Enberg said he needed a signature call after being hired to do play-by-play at Indiana in 1957, and it stuck.

“It’s been a good friend for, well, 50 years,” he said.

He also was known for his baseball catchphrase of “Touch ‘em all!” for home runs.

“Dick was an institution in the industry for 60 years and we were lucky enough to have his iconic voice behind the microphone for Padres games for nearly a decade,” Padres owners Ron Fowler and Peter Seidler said in a statement.

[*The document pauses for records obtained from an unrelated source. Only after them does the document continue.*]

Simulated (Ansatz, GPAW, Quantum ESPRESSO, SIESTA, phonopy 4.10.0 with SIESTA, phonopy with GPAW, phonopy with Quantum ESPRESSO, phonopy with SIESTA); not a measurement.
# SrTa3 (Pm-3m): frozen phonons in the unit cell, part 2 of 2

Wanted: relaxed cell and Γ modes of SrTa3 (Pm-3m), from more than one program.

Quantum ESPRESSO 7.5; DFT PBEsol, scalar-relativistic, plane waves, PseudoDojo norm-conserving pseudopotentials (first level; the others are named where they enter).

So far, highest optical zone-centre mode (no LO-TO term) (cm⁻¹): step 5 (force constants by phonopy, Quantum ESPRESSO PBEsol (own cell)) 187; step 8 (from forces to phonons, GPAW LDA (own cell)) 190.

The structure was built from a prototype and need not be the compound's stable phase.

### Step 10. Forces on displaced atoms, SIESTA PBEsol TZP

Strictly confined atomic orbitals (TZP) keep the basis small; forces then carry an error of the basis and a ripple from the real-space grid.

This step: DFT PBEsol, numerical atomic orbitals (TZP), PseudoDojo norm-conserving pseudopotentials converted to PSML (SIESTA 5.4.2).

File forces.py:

Raised in Armada, Michigan, Enberg’s first radio job was actually as a radio station custodian in Mount Pleasant, Michigan, when he was a junior at Central Michigan. He made $1 an hour. The owner also gave him weekend sports and disc jockey gigs, also at $1 an hour. From there he began doing high school and college football games.

During his nine years broadcasting UCLA basketball, the Bruins won eight NCAA titles under Wooden. Enberg broadcast nine no-hitters, including two by San Francisco’s Tim Lincecum against the Padres in 2013 and 2014.

He said the most historically important event he called was “The Game of the Century,” Houston’s victory over UCLA in 1968 that snapped the Bruins’ 47-game winning streak.

“That was the platform from which college basketball’s popularity was sent into the stratosphere,” Enberg said just before retiring from the Padres. “The ‘79 game, the Magic-Bird game, everyone wants to credit that as the greatest game of all time. That was just the booster rocket that sent it even higher. … UCLA, unbeaten; Houston, unbeaten. And then the thing that had to happen, and Coach Wooden hated when I said this, but UCLA had to lose. That became a monumental event.”

Enberg won 13 Sports Emmy Awards and a Lifetime Achievement Emmy. He received a star on the Hollywood Walk of Fame, and UCLA named its Media Center in Pauley Pavilion after Enberg this year.